Clarification on default behavior for incremental append sync

Hi Team! I have implemented a custom connector using the Python CDK and am currently wondering about the persistence of state when syncs fail. Namely, if a sync fails, is the state still persistent and used in the next sync?
I’ve been trying to find an answer myself and came across Periodically checkpoint state during syncs · Issue #2627 · airbytehq/airbyte · GitHub, where it seems mid-stream persistence has been implemented (?), but I can’t find details about what changed. In my case, it’s okay if the state is not to persistet if a sync fails, because I can handle duplicate records after re-triggering the sync in the destination. However, I’m not sure what is the default behavior right now. I also read about the section Checkpointing state (see here Incremental Streams - Airbyte Documentation) section in the docs, which seem to be for persisting state mid-stream, but I have not implemented any of the two methods. Am I correct that state is only persistent at the end of a successful sync, if I haven’t used one of the two checkpointing state methods?

Hey @Timo

Let me summarize and clarify the default behaviors around state checkpointing:

  1. State checkpointing is available on incremental sync only.
  2. It happens after a stream slices was entirely red or when the counter of records matches the state_checkpoint_interval value.
  3. If you both use stream slices and state_checkpoint_interval the checkpointing happens when the record count matches the state_checkpoint_interval within a stream slice.

Am I correct that state is only persistent at the end of a successful sync, if I haven’t used one of the two checkpointing state methods?

No, because the state is checkpointed after successful read of a stream slice or after reading a batch of records corresponding to state_checkpoint_interval. It avoids the need of re-reading already successfully synced data.

Hi augustin,
thanks for the quick reply! Just a follow up. In my custom connector, I’m using
state_checkpoint_interval = math.inf to not save state in after a set number of read records at the moment, and furthermore I have not overwritten the default stream_slices method in the Python cdk (see here airbyte/core.py at 8500fef4133d3d06e16e8b600d65ebf2c58afefd · airbytehq/airbyte · GitHub). So I have not defined what a stream slice is in my case. Can it still happen that the state is saved before a sync has successfully completed (e.g. after some data has been flushed and inserted in the destination)?

PS: I understand the benefits of making state saves mid-sync, and will think about changing the custom connector to make use of it, but the current implementation did not foresee saving of state if the sync was not entirely successful.

Hey @Timo,
What’s the parent class of your incremental stream?

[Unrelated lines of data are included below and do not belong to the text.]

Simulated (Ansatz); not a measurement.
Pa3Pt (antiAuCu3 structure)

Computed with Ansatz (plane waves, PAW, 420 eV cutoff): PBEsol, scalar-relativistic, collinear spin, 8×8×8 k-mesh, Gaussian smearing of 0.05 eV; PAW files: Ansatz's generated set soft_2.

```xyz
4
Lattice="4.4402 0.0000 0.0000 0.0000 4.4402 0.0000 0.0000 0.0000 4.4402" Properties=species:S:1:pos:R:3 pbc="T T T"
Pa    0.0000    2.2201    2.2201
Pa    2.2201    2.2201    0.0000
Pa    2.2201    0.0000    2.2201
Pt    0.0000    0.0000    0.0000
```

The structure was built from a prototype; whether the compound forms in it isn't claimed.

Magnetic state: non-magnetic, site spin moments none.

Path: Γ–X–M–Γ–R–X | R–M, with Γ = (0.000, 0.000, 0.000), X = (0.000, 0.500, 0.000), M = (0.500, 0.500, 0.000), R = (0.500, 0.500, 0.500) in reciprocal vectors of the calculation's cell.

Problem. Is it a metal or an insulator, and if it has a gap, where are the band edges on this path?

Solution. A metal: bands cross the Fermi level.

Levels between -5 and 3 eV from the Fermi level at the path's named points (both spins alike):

If you don’t want to benefit from the state checkpointing I’d rather set state class attribute to None and not set state_checkpoint_interval as it already defaults to None .

It inherits from HttpStream (airbyte_cdk.sources.streams.http). I see that there is a (new ?) IncrementalMixin now, but the current implementation does not make use of that Mixin.

IncrementalMixin was recently added to the CDK to simplify incremental implementation and state management. The get_updated_state is now deprecated, so feel free to use the new IncrementalMixin.